With a colder-than-average January this year, we northerners saw our fair share of road salt to keep us safe while in transit. If you didn’t see the thick mounds of salt pebbles lining the asphalt, then you certainly noticed the cakey, white powder it left on your car or the paleness of the salt-laden cement. Now, as daytime temperatures are beginning to quickly rise with the coming of an unusually early spring, salt is still being sprinkled on highways and sidewalks alike to keep these paths free from overnight ice. While snow, safe ice, and consistent cold temperatures are becoming more of a question with each passing winter, one thing remains a constant here in the North: salt.
Early Road Salt Use
The first use of road salt in the United States was in New Hampshire around 1940. Prior to 1940, drivers used snow tires and chains to gain more traction while driving. Additional safety measures included sand, and of course plowing. Back then, people didn’t expect roads to be perfectly clear; as long as roads were passable, they could use their other traction devices to surmount any lingering ice and snow.
When other states began to catch on to the decreased crash rates in New Hampshire, they too began making use of this “new” technology. They learned that by using salt, they could lower the freezing point of water on top of frozen surfaces, raising its temperature and melting the surrounding ice and snow. The salt being used in the 1940’s, though, was hardly revolutionary; it was nothing more than granular sodium chloride, the unpurified version of the stuff found on your kitchen table at home. Still, road salt was gaining nationwide traction (no pun intended), and even began to be used by the U.S. highway system as they expanded in the 1950’s.

Road Salt Today
During the winter of 1941-1942, just 5,000 tons of salt were used across the United States. That number skyrocketed through the late 20th century, helped greatly by studies done in 1972, 1976, and 1993 that proved the effectiveness of deicing salts on road safety. Today, that meager 5,000 tons is up to an astounding 20 million tons annually, with little sign of slowing down.

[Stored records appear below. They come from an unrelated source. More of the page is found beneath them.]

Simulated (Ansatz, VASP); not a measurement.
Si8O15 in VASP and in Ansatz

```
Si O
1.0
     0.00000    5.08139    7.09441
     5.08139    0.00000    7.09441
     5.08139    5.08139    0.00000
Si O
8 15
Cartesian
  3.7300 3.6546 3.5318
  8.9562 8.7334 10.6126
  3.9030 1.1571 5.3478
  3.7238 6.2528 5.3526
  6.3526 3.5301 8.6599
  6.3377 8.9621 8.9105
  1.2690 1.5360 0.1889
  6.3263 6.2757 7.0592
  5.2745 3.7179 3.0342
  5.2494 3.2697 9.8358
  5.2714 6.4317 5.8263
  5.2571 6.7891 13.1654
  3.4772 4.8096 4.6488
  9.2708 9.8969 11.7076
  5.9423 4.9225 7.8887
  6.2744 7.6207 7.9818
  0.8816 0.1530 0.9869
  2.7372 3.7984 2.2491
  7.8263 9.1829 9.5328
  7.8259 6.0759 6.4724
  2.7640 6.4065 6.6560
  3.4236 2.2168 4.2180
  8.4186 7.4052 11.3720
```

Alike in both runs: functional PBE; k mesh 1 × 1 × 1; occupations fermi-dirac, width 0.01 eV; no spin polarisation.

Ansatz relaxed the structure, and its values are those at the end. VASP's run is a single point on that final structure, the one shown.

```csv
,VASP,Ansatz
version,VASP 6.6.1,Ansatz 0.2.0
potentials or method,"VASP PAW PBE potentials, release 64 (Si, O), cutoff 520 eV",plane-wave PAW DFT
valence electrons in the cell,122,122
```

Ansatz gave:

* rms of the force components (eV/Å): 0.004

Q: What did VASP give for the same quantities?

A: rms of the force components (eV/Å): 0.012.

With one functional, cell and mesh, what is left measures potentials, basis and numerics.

Though sodium chloride still makes up the bulk of that figure, magnesium chloride and calcium chloride have also started to gain popularity.
Damage to the Environment: General Overview
In the 1970’s, Americans finally opened their eyes to the possibility that road salt was causing harm to their land and water. Unfortunately, by that time US cities and towns were already dependent on salt, and there was no feasible way to end its use. Even today, after years of studies on the harmful effects of deicing salt, transportation departments across the nation continue to dump the stuff on roads.
37% of the drainage area in the Lower 48 has experienced increasing salinity over the past 50 years. One study found that 84% of urban streams in the sample area had rising chloride levels (the major contaminant from salt), and 29% exceeded federal drinking safety guidelines for at least part of the year. What we have found is streams in areas with little to no snowfall don’t have the same issues with high chloride. Additionally, urban streams surrounded by more roadways than their rural counterparts have far higher chloride concentration than those in the sticks. All of this data suggests that road salt, not other contaminants, is causing chloride pollution and water salinization across the North.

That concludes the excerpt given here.